A busy west London flyover that closed before Christmas due to major structural problems will partially reopen before this morning's rush hour, transport chiefs have said.
One lane of light traffic will be permitted in each direction along the Hammersmith flyover as vital repair works continue, Transport for London (TfL) said.
However, drivers are still being advised to avoid the area with more traffic chaos, which has blighted the area since the route was shut, expected.
The thoroughfare, on the A4 at Hammersmith, was closed on December 23 due to water damage that corroded and weakened cables that give the bridge its strength.
TfL said engineers have been working around the clock to fix the problem and expect the flyover to be repaired and fully operational in four months time, ready for this summer's London Olympics.
More work will be carried out on the bridge after the 2012 Games.
Structural engineers say it is safe for cars, vans and other light vehicles to use the route, but width restrictions will prevent large vehicles such as HGVs and coaches from crossing.
The closure has caused long delays over the past three weeks, with the 1961-built flyover not only used by those going to and from Heathrow airport, but also one of the main routes into London as it is an extension of the M4.
Boris Johnson, Mayor of London, said: "I made it very clear the Hammersmith Flyover should not be closed for one minute longer than it has to be and this partial reopening will provide some relief for the thousands of motorists and local people whose lives have been disrupted."

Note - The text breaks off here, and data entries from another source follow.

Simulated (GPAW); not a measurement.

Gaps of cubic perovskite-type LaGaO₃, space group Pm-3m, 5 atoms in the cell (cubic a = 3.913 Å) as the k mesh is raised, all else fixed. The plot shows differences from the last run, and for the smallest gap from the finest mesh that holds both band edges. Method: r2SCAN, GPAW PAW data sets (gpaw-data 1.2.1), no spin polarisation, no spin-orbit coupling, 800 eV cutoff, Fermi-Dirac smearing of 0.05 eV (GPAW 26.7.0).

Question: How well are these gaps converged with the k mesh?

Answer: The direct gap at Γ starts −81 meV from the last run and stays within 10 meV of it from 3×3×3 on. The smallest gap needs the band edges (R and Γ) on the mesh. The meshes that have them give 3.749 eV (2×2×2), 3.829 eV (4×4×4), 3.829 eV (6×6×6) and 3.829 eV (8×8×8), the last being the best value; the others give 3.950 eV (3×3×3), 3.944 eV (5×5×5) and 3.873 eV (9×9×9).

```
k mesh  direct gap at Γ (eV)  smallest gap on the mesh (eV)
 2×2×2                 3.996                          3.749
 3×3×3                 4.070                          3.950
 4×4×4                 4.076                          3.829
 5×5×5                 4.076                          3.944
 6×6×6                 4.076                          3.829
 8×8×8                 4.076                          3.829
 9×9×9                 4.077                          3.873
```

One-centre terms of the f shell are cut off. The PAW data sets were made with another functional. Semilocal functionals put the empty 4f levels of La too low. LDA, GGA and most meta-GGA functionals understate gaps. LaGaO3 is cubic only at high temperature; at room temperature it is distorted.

Garrett Emmerson, chief operating officer for surface transport at TfL added: "Our engineers, contractors and suppliers have worked day and night during the Christmas period and beyond to enable us to partially reopen the flyover as quickly as possible.
"This should significantly reduce the traffic disruption many thousands of drivers have been experiencing since the flyover closed, and means that work to fully reopen the flyover will be completed well before the London 2012 Games."